On Fri, Jan 14, 2011 at 03:43:34PM -0600, bpm@xxxxxxx wrote:
> Hi Dave,
> On Fri, Jan 14, 2011 at 11:29:00AM +1100, Dave Chinner wrote:
> > I've noticed a few suspicious things trying to reproduce the
> > allocate-in-the-middle-of-a-delalloc-extent,
> > Secondly, I think we have the same expose-the-entire-delalloc-extent
> > -to-stale-data-exposure problem in ->writepage. This onnne, however,
> > is due to using BMAPI_ENTIRE to allocate the entire delalloc extent
> > the first time any part of it is written to. Even if we are only
> > writing a single page (i.e. wbc->nr_to_write = 1) and the delalloc
> > extent covers gigabytes. So, same problem when we crash.

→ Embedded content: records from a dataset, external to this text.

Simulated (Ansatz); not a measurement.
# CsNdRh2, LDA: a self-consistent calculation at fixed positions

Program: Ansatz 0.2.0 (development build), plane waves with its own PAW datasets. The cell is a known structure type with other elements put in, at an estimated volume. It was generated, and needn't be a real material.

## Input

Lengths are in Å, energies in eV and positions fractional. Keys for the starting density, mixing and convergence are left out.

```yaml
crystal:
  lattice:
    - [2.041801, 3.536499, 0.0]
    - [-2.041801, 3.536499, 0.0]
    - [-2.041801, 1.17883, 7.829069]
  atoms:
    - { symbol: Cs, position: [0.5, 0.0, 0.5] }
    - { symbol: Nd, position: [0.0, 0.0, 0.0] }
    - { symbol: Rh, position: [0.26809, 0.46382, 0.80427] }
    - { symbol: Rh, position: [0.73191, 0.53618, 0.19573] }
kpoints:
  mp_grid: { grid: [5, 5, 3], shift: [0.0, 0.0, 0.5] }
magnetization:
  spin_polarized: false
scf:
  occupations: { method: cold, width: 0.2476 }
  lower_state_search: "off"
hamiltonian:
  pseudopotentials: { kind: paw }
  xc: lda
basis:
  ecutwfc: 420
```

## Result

> > Finally, I think the extsize based problem exposed by test 229 is a
> > also a result of allocating space we have no pages covering in the
> > page cache (triggered by BMAPI_ENTIRE allocation) so the allocated
> > space is never zeroed and hence exposes stale data.
> This is precisely the bug I was going after when I hit the
> allocate-in-the-middle-of-a-delalloc-extent bug. This is a race between
> block_prepare_write/__xfs_get_blocks and writepage/xfs_page_state
> convert. When xfs_page_state_convert allocates a real extent for a page
> toward the beginning of a delalloc extent, XFS_BMAPI converts the entire
> delalloc extent. Any subsequent writes into the page cache toward the
> end of this freshly allocated extent will see a written extent instead
> of delalloc and read the block from disk into the page before writing
> over it. If the write does not cover the entire page garbage from disk
> will be exposed into the page cache.
I see from later on you are getting this state fom using a large
extsize. Perhaps this comes back to my comment about extsize
alignment might be better handled at the .aio_write level rather
than hiding inside the get_block() callback and attempting to handle
the mismatch at the .writepage level.
Worth noting, though, is that DIO handles extsize unaligned writes
by allocating unwritten extsize sized/aligned extents an then doing
conversion at IO completion time. So perhaps we should be following
this example for delalloc conversion....
I think, however, if we use delalloc->unwritten allocation, we will
need to stop trusting the state of buffer heads in .writepage. That
is because we'd then have blocks marked as buffer_delay() that
really cover unwritten extents and would need remapping. We're
already moving in the direction of not using the state in buffer
heads in ->writepage, so perhaps we need to speed up that
conversion as the first. Christoph, what are you plans here?
> > I'm sure there are other ways to solve these problems, but these two
> > are the ones that come to mind for me. I'm open to other solutions
> > or ways to improve on these ones, especially if they are simpler. ;)
> > Anyone got any ideas or improvements?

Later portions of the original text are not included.